These turkey stuffed portobello mushrooms have creamy black garlic cheese, spinach, onions and roasted red peppers for an easy and unbelievably tasty dinner!
Want to laugh? One of the first recipes I posted (about a whole month into blogging) was for spinach and cheese stuffed portobello mushrooms. Go take a look at that post (don’t be thrown off by the first picture of that phallic mushroom from wikipedia) then come back and laugh with me.
Another great stuffed vegetable recipe from the early days were these Cheesy Mushroom Stuffed Peppers. Not quite as bad as those stuffed mushrooms but comical nonetheless for sure!
Ah, good times.
I still stand by that stuffed mushroom recipe though.
I actually remember how cheesy and delicious it was that day I made it but if given the choice now, pretty sure I’d pick these turkey stuffed portobello mushrooms instead.
That whole “we eat with our eyes first” thing might just have some legs.
The addition of lean turkey gives them staying power those original stuffed mushrooms didn’t have while the addition of the black garlic creamy gourmet cheese (and some extra cheddar for good measure) keeps them creamy and cheesy like any good stuffed vegetable should be.
The black garlic gourmet cheese is delicious enough to eat straight out of the container with a simple cracker.
In fact, it was hard to save it for the recipe when initially trying it that way.

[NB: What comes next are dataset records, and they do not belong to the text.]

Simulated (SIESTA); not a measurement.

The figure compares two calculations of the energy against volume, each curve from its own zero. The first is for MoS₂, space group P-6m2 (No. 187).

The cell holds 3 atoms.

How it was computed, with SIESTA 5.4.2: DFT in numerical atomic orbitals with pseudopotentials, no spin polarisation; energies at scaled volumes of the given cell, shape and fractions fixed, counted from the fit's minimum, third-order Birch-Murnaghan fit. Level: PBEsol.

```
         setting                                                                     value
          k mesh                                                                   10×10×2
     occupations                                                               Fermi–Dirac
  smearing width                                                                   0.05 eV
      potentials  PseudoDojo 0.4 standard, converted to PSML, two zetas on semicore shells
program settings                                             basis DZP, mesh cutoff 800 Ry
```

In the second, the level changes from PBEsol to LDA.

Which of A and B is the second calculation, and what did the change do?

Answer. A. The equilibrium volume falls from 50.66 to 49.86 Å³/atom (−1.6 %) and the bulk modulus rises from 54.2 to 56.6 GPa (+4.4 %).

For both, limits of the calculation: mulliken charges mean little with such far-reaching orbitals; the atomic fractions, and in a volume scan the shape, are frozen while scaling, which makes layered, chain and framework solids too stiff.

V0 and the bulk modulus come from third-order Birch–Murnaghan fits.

With quality ingredients, nothing artificial and an incredible taste, it’s a spread you could just as easily put out as is for an appetizer tray as you could cooking with it like in these turkey stuffed portobello mushrooms.
Considering the timing, feel free to use leftover Thanksgiving turkey (dark meat fans raise your hand!!) in place of the ground turkey, it’ll work just as well.
You can also try them with some ground sausage for an even more decadent dinner. Either way, your mouth won’t be disappointed.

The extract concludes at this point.